The DC Public Library (DCPL) board rejected that design in January in favour of a more modest scheme. The project has now been significantly scaled back with a one-storey trapezoidal rooftop addition, ahead of submission to the various local organisations that have to approve the plans.
The rooftop structure has rounded edges – a deliberate contrast to the existing rectilinear building – and is topped by a green roof, partially covering a landscaped outdoor terrace.
The city library was Ludwig Mies van der Rohe's last building and was completed three years after his death in 1972. The revamp is expected to cost $150 million (£97.7 million).
The design will be shown to the US Commission on Fine Arts on 16 July and the Washington DC Historic Preservation Review Board on 23 July.
"In terms of the historic elements of the building, I'm hoping [this design is] pretty close to final, but that really does depend on the feedback that we get from the regulatory agencies," DCPL executive director Richard Reyes-Gavilan told Architect magazine.
The Mecanoo and Martinez + Johnson team won a competition for the project last year. The brief was to explore two possible options for the building – either retaining it as a stand-alone structure or extending it upwards and turning it into a mixed-use complex.
The DCPL board opted to go forward with a stand-alone scheme, including a rooftop addition. This third option has since been developed by the Mecanoo-led team, keeping many of the bones of the original building intact while inserting new elements, including a ground-floor hall with 200 seats for lectures and the performing arts.
A new open curving stairwell along the facade – which will possibly be lined in bright colours – is designed to draw people up through the building to the roof terrace. The plan also adds a new cafe off the theatre, and turns an existing driveway into a ground-floor terrace.
In her original presentation of the project, Mecanoo principal Francine Houben said she hoped to make the building feel more humane and bring a "feminine" touch to the project. Where Mies van der Rohe was "rational," Houbin would take a more "emotional" approach, she said.
"Books don't like light. People like light. Bring the people to the facade," said Houben.
She also said that there should be a variety of spaces with different atmospheres, including solitary spaces for focused study and noisy, social areas for interaction and collaboration.

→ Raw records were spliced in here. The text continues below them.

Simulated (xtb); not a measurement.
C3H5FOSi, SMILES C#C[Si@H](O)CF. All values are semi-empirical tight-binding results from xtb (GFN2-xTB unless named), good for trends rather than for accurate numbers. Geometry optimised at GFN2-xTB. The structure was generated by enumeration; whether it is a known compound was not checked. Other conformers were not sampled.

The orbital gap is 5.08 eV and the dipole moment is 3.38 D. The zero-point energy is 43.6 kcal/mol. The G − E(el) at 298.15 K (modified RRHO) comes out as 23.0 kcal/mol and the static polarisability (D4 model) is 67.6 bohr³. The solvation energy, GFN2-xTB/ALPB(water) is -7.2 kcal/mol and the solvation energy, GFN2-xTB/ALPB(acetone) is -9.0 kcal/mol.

"We will pay respect to Mies van der Rohe and research what is possible to prepare this building for the library of the future," she added. "But most important is bringing out the values of Martin Luther King. My dream is to make this building to reflect his ideals."
Mecanoo, which has completed bold structures in Europe that include the Birmingham Library in the UK and the new train station and municipal offices in Delft, has recently found success in the US with a more low-key approach.
The firm recently completed the Bruce C Bolling Municipal Building in Boston, which incorporated a historic masonry building into an extension with a distinctive patterned brick skin.